The Impact of Technology On Your Memory

Take a moment to think about the last time you memorized someone’s phone number. Was it before you had a cell phone…like 20 years ago? And when was the last time you were at a dinner party or having a conversation with friends when you took out your phone to Google the answer to someone’s question? Probably last week.

Technology changes the way we live our daily lives, the way we learn, and the way we use our faculties of attention – and a growing body of research has suggested that it may have profound effects on our memories (short-term or working memory) and in some cases altering or impairing its function.

The implications of a poor working memory on our brain functioning and overall intelligence levels are difficult to overestimate. “The depth of our intelligence hinges on our ability to transfer information from working memory, the scratch pad of consciousness, to long-term memory, the mind’s filing system,” Nicholas Carr, author of The Shallows: What The Internet Is Doing To Our Brains. “When facts and experiences enter our long-term memory, we are able to weave them into the complex ideas that give richness to our thought.” While our long-term memory has a nearly unlimited capacity, short-term memory has more limited storage, and that storage is very fragile. “A break in our attention can sweep its contents from our mind,” Carr explains.

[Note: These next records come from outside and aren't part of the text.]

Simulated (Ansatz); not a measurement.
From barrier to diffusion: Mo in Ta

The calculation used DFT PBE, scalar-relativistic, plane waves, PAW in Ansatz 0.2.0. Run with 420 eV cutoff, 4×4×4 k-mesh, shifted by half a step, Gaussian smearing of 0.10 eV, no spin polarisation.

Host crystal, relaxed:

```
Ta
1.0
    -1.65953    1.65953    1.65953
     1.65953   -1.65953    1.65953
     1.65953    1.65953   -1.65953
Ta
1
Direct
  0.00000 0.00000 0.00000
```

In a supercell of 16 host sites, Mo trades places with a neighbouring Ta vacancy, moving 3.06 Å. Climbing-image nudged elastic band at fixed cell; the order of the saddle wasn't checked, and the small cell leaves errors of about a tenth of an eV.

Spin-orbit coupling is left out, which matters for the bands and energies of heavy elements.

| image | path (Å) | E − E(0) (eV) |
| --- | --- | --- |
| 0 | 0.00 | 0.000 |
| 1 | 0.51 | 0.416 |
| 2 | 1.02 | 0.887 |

Even a single session of Internet usage can make it more difficult to file away information in your memory, says Erik Fransen, computer science professor at Sweden’s KTH Royal Institute of Technology. Most of us aren’t able to effectively manage the overload of information we’re constantly bombarded with.

Research has found that when we know a digital device or tool will remember a piece of information for us, we’re less likely to remember it ourselves. A recent Scientific American article likened the Internet to the brain’s “external hard drive,” explaining that the social aspect of remembering has been replaced by new digital tools. Remembering is, historically, a social process – we remember certain things and share those things with others, and in turn, rely on others to fill us in on the things we’ve forgotten.

Attention is key to forming strong memories. So that movie you texted and tweeted your way through last night? You may not be able to remember many of the details when a friend asks you about it a few days later. When we’re not paying good attention, the memories we form aren’t very robust, and we have a problem retrieving the information later.

Recently at MIT, researchers identified a neural circuit that helps the brain to create long-lasting memories, and the circuit was found to work more effectively when the brain is actively paying attention to what it’s looking at. Numerous studies have also found that when students multitask while doing schoolwork, they understand and retain less information.

Harvard physics professor John Edward Huth wrote that the Internet may have a greater effect on our sense of meaning than we realize. He explained that an over-reliance on technology has a tendency to encourage us to isolate pieces of information without fitting them into a broader cognitive schema. “Sadly, we often atomize knowledge into pieces that don’t have a home in a larger conceptual framework,” Huth wrote. “When this happens, we surrender meaning to guardians of knowledge and it loses its personal value." But we need this larger story to help ourselves remember the smaller details. We need this broader context, often, to hook the detail into our minds. The bottom line? If you lose the bigger story, you are likely to lose the smaller details, too.

So-called “senior moments” are becoming increasingly common among younger people and it’s thought to be due, at least in part, to excessive reliance on technology. A 2013 national poll found that millennials (aged 18-34) are more likely than those over the age of 55 to forget what day it is (15 percent vs. 7 percent) and where they put their keys (14 percent vs. 8 percent). Gen-Yers even forget to take a shower (6 percent) more frequently than seniors. Rising stress levels could be a factor as well.